WEST NORFOLK AND THE FENS: You had to be slightly unhinged to even try fishing at the weekend – let alone expect to catch anything.

Yet we sat it out on Sunday, on the few hundred yards of the Ouse that weren't frozen from bank to bank – and not surprisingly didn't catch anything.

I checked out a couple of stillwaters and found the ice was nearly two inches thick in places. Drains large and small were also solid.

I drove around until I found clear water and Bob King getting his gear out of the van.

'You've got to be in it to win it mate,' he said as we pitched up in adjacent swims.

I reeled in one of the deads when a twig fouled the line an hour later to find it had hardly thawed. And the bead above the big sea slider had frozen to the braid.

Yet the river didn't look too bad to me – bit of flow, bit of colour with just the odd bit of debris coming down. One run's all you need, I kept telling myself.

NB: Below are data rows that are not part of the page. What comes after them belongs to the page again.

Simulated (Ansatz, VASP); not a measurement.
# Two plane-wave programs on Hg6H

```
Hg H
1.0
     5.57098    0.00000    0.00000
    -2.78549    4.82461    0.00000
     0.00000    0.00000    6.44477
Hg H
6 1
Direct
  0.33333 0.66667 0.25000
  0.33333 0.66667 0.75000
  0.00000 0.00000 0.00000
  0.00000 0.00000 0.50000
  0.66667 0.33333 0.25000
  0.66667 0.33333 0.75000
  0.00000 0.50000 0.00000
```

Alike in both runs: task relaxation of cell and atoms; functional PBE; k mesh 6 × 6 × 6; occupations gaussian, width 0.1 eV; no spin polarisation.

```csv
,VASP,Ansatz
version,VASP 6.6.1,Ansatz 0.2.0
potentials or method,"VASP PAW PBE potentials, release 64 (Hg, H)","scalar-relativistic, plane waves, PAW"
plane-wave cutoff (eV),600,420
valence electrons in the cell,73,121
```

I thought there would have been another piker or two out. Or some die-hard maggot drowners after the roach the grebe and a merganser were diving for, amid a flock of coots. But no, we were the only ones on the whole King's Lynn stretch, the bailiff confirmed when he rocked up.

He could have said only ones stupid enough but didn't, being the smiley, glass half-full bailiff he is.

I felt sorrier for him than us, when he said he'd been round to check all their waters.

Spare a thought for people like the Lynn bailiff this Christmas. You might curse your luck when you hand over your fiver, but at least there are people out there keeping an eye on the drains and rivers in this part of the Fens.

If you are out over the next few days be warned – the back roads are going to be icy and the danger's not over if you do find somewhere clear to fish.

The banks are frozen solid and slippery in places.

I say this after watching Bob perform a move that would have gone down a storm on Strictly Come Dancing as he lost his footing on the steep floodbank, did a demi-pirouette and ended up on his rear end.